Inference with Trained Weights

There were two methods by which we assessed the zero/few shot capabilities of LifeGPT. Both methods required prompting the model with an initial input sequence of tokens, followed by autoregressive generation for a pre-selected number of tokens (since all games we considered were the same size).

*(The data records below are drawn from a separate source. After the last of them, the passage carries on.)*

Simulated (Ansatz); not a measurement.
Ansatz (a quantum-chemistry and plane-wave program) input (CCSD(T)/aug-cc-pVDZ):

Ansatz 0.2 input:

The basic process for all inferencing with LifeGPT is described as follows:

  1. Initialize Modules and Relevant Functions:
import os
import numpy as np
import pandas as pd
import matplotlib.pyplot as plt
import re
import torch
from x_transformers import TransformerWrapper, Decoder
from x_transformers.autoregressive_wrapper import AutoregressiveWrapper
import typing

# Ensure Torch is using Cuda
device = torch.device("cuda" if torch.cuda.is_available() else "cpu")
print(device)

class Tokenizer:
    def __init__(self, n_pad: int, device: torch.device, pad_byte: int = 0):
        self.n_pad = n_pad
        self.device = device
        self.pad_byte = pad_byte

    def tokenize_str(self, sentence: str, encoding="utf8", do_padding=True):
        base = list(bytes(sentence, encoding))
        if do_padding:
            if len(base) < self.n_pad:
                base.extend([self.pad_byte] * (self.n_pad - len(base)))
            assert len(base) == self.n_pad, f"n_pad is too small, use {len(base)} or greater."
        tensor = torch.Tensor(base)
        return tensor.long().to(self.device)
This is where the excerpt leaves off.